In Hosea 11:7, God says, “My people are bent on apostatizing. They are bent on turning from Me.” And so, this is something that’s always gone on. People who knew the truth reject the truth, even in the life of Jesus. If you’ll look at John 6, verse 66, “As a result of this, many of His disciples withdrew and were not walking with Him anymore.” There was teaching that Jesus gave that drove them out, and they literally apostatized; they vanished; they became apostate to the truth that they heard when they rejected it.

In the Olivet Discourse, toward the end of our Lord’s ministry, Matthew 24 records in verse 9, Jesus said, “Then they will deliver you to tribulation; they will kill you. You will be hated by all nations on account of My name. And at that time many will fall away, many will become apostate.

Second Peter 2 - just giving you a smattering of these - verse 20, it says, “For if, after they have escaped the defilements of the world by the knowledge of the Lord and Savior Jesus Christ, they are again entangled in them and are overcome; the last state has become worse for them than the first.” If you know the truth, if you have come to the knowledge of the Lord and Savior in your mind, and you go back, and are entangled again in the defilements of the world, the last state is worse than the first. “It would be better for them not to have known the way of righteousness than having known it, to turn away from the holy commandment delivered to them. They are like a dog returning to its own vomit or a sow, after washing, returning to wallow in the mire.”

The Bible does not have very commending language to bestow upon apostates. And they are going to be everywhere. 1 Timothy chapter 4 tells us, “The Spirit explicitly says that in the latter times some will fall away from the faith.” There’s the same term. They will defect. In the words of Paul to Timothy, “They will make shipwreck of the faith,” back in chapter 1, verse 19. Or in the modern terminology, “Their faith will come to an end like a plane crash.”

In 2 Timothy, we find the same kind of thing. “The day is going to come” – writes Paul to Timothy – “when they will not endure sound doctrine.” Verse 4, “They will turn away their ears from the truth, turn aside to myths.”

Now, what’s really serious – back to Jude – is that these people get inside Christianity and embed themselves unnoticed. They creep in unnoticed. And so, we have to go to war in a civil war sense. That’s hard to pull off nowadays, isn’t it? Because the big deal now is, “Let’s love everybody; let’s get along; let’s not fight; let’s be tolerant.” We’ve got a war to fight, and the war that we have to fight is right here inside – inside the Church. We have demon-controlled preachers and demon doctrines; and hypocritical liars; and people who don’t want the truth, and they’ll go to churches that don’t preach it and not to ones that do.
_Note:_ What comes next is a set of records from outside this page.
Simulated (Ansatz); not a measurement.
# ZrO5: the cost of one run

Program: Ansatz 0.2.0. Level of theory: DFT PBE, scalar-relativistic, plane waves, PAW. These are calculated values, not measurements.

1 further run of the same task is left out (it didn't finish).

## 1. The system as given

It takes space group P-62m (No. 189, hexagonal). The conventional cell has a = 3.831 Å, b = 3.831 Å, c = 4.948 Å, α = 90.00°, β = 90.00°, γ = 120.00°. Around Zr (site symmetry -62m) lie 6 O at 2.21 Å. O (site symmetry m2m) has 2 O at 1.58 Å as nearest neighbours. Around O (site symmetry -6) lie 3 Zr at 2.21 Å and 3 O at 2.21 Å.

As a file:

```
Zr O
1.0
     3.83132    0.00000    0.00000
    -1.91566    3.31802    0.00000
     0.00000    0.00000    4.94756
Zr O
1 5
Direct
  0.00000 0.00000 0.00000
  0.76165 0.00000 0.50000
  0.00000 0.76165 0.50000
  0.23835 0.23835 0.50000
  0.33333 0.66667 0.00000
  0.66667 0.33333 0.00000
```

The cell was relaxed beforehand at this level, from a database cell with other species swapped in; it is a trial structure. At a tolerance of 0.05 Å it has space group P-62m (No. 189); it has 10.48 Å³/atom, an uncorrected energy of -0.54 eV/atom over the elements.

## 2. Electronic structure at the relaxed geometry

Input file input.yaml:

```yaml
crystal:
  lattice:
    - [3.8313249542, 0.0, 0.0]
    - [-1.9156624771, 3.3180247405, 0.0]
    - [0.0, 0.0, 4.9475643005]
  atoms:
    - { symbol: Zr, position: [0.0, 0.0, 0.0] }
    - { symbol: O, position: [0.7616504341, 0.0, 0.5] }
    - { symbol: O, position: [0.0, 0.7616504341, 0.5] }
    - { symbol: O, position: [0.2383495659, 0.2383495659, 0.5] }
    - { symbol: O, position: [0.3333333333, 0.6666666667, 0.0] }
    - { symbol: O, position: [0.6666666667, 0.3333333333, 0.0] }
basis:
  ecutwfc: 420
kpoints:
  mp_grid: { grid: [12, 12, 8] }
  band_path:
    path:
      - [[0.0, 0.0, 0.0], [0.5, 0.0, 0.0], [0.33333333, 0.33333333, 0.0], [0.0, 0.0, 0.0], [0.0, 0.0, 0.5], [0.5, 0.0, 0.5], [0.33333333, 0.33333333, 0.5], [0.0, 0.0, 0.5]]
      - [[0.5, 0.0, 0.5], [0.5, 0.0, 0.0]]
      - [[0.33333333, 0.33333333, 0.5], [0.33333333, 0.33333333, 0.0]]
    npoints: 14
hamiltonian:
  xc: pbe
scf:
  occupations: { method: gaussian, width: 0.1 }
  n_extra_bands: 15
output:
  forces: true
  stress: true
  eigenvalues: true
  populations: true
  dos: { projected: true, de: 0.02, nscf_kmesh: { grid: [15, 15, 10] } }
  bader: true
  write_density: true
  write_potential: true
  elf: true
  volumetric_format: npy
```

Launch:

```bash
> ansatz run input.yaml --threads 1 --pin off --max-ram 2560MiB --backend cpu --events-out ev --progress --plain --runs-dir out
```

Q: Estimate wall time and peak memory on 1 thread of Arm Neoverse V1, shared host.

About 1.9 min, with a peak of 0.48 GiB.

We have apostasy in the Church. That’s where it’s dangerous. They’ve always infiltrated; they’ve always come in. That is the strategy. What does Paul say in Acts 20? This was so definitive and determinative in my early ministry. The twentieth chapter of Acts. I basically lived in that chapter for years in the beginnings of my time here. And the apostle Paul tells the people, in Acts 20:28, “Be on guard for yourselves and all the flock.” You’ve got to be on guard. Why? “Because after my departure, savage wolves will come in among you, not sparing the flock” – and here’s the danger – “From among your own selves men will arise, speaking perverse things, to draw away the disciples after them.

“And therefore, be on the alert, remembering that night and day, for a period of three years, I didn’t cease to admonish each one with tears.” How are you going to deal with it? Well, he says, “I commend you to God and to the word of his grace, which is able to build you up” – the only way that you’re going to be able to defend yourself against this is to know the Word so well that you can recognize the apostasy.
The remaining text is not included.